The L'Adroit towers over the surrounding ships and exhibit hall at NavDex in Abu Dhabi. (Chris Cavas / Defense News)
ABU DHABI — The warships gathered here at NavDex, the naval component of the IDEX defense trade show, are an interesting collection of corvette and patrol-size small combatants, and while the ships’ overall size won’t dominate most working harbors, one high-rising, conical shape clearly stands out from the rest.
The prototype Gowind offshore patrol vessel (OPV) L’Adroit presents a striking profile — long and low fore and aft, a high, faceted superstructure amidships dominated by a conical tower mast. French shipbuilder DCNS, which funded construction of the OPV, hopes potential customers notice more than the profile and see in the L’Adroit and its associated Gowind family of designs an adaptable, affordable concept suitable for a variety of conditions.
The ship, still technically owned by DCNS, was transferred to the French Navy in October 2011 for three years of testing, evaluation and demonstration, and left Toulon in January for a six-month cruise to the Indian Ocean and Arabian Gulf operating areas.
Manned by two rotating crews, dubbed A and B, the idea, said Cmdr. Sacha Bailly, commanding officer of the L’Adroit’s B crew, is to see if the ship can operate underway for 300 days a year, and whether the small 32-person core crew can maintain two months of continuous, deployed operations.
“We’ve already operated 200 days at sea with the ship, and we’re pushing to 300,” Bailly said Feb. 18 during an interview onboard the OPV.
For the deployment, he said, “we wanted to see how the ship operates in the anti-piracy mission. I’m quite confident we can do more or as much in that role as a larger ship.”
The L’Adroit already has operated with a coalition task force in the Red Sea and off the Horn of Africa, and, after a visit to Muscat, Oman, will join up with the European Union’s Operation Atalanta anti-piracy task force in the Gulf of Aden. A crew swap is scheduled for late April at the French Indian Ocean island of La Reunion, and the ship is to return to Toulon in July.

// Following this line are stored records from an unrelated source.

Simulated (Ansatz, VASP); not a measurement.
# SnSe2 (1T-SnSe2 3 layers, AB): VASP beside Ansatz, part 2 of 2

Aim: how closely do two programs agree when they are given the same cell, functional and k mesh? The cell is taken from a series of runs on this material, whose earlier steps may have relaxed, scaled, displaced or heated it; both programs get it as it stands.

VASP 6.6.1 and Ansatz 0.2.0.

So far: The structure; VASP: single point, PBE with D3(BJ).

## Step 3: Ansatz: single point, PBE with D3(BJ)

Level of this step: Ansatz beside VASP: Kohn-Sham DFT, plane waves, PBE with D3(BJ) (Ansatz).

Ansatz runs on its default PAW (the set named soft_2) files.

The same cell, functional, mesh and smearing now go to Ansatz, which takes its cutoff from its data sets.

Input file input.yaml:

The 1,000-ton, 87-meter-long ship is designed to be manned by a crew of 32 sailors although, for the deployment, seven additional sailors have been added to handle increased watch standing needs. The OPV is carrying six Marines for use in maritime inspection boarding parties, along with a four-person aviation detachment to tend to the small Schiebel S-100 Camcopter UAV.
Although on display on the flight deck for NavDex visitors, the tiny UAV was barely noticeable.
“It’s perfect for us,” said Lt. Cmdr. Charles-Eric Canonne, the ship’s executive officer. “It’s small and light, and easy to handle.”
Bailly, while expressing confidence in the ship’s ability to carry out constabulary missions and operate on the high seas, acknowledged his chief concern is crew fatigue, should operations prove too intense.
“If we’re boarding one ship a day, it’s no problem,” he said. “But if we’re doing three a day, for several days, that could become an issue.
“But we’ll see. It’s experimental; that’s why we’re here.”
The L’Adroit’s Gowind design provides a very high command view from the bridge level, four decks above the main weather deck. Large windows provide a 360-degree panoramic view, and a walkway circles the entire pilothouse.
The ship’s combat information center is located behind the bridge, and behind that, to starboard, is the flight control center overlooking the flight deck. Small-boat launch-and-recovery operations from the twin stern ramps also are visible from the bridge.
A large space directly below the bridge is used as a demonstration center for various systems, and the crew, Canonne said, is increasingly using the space for communications and to set up laptop computers.
The hangar can accommodate a small, 5-ton helicopter, Canonne said, while the flight deck can take a 10-ton helo.
The side-by-side launch ramps in the stern are not covered over, but DCNS points out the Gowind is the only current design able to simultaneously launch and recover two rigid-hull inflatable boats (RHIBs).
Unlike other recovery systems where a RHIB charges up the ramp and crew members secure a rope around a hook, the L’Adroit trails a rope which the RHIB crew picks up in the water and attaches to their craft, which is hauled up the ramp by a winch.
The ramps normally are configured to operate 9.35-meter and 7.8-meter RHIBs, but, Canonne said, boats up to 11 meters long can be accommodated.
Dedicated spaces just forward of the ramps and below the flight deck allow special operations forces to gather and stow weapons and gear close to the boats, and a special changing room is provided.
The L’Adroit is fitted with 59 berths, and, unusual in a modern naval ship, the hull is pierced with five portholes a side, most in the mess spaces.
“I like them,” Bailly proudly declared. “It’s good. We’re not exactly a warship,” he noted.
A number of commercial-standard design features, rather than heavier and more expensive naval fittings, are evident. The relatively light hatches aren’t spring-loaded, meaning some fitted at an angle need more muscle power to open or will slam shut if one isn’t careful, and steep naval ladders are replaced by more conventional stairwells.
“You make compromises, that’s clear,” Canonne said.
A Gowind Success
DCNS has yet to find a paying customer for the Gowind OPV represented by the L’Adroit. But a larger, 2,000-ton “Gowind Combat Corvette” version was chosen in late 2011 by Malaysia for that country’s littoral combat ship program.
A source at the NavDex show said contract negotiations between DCNS and the Malaysian Navy to build six of the ships were in the “final stages,” with agreement expected soon.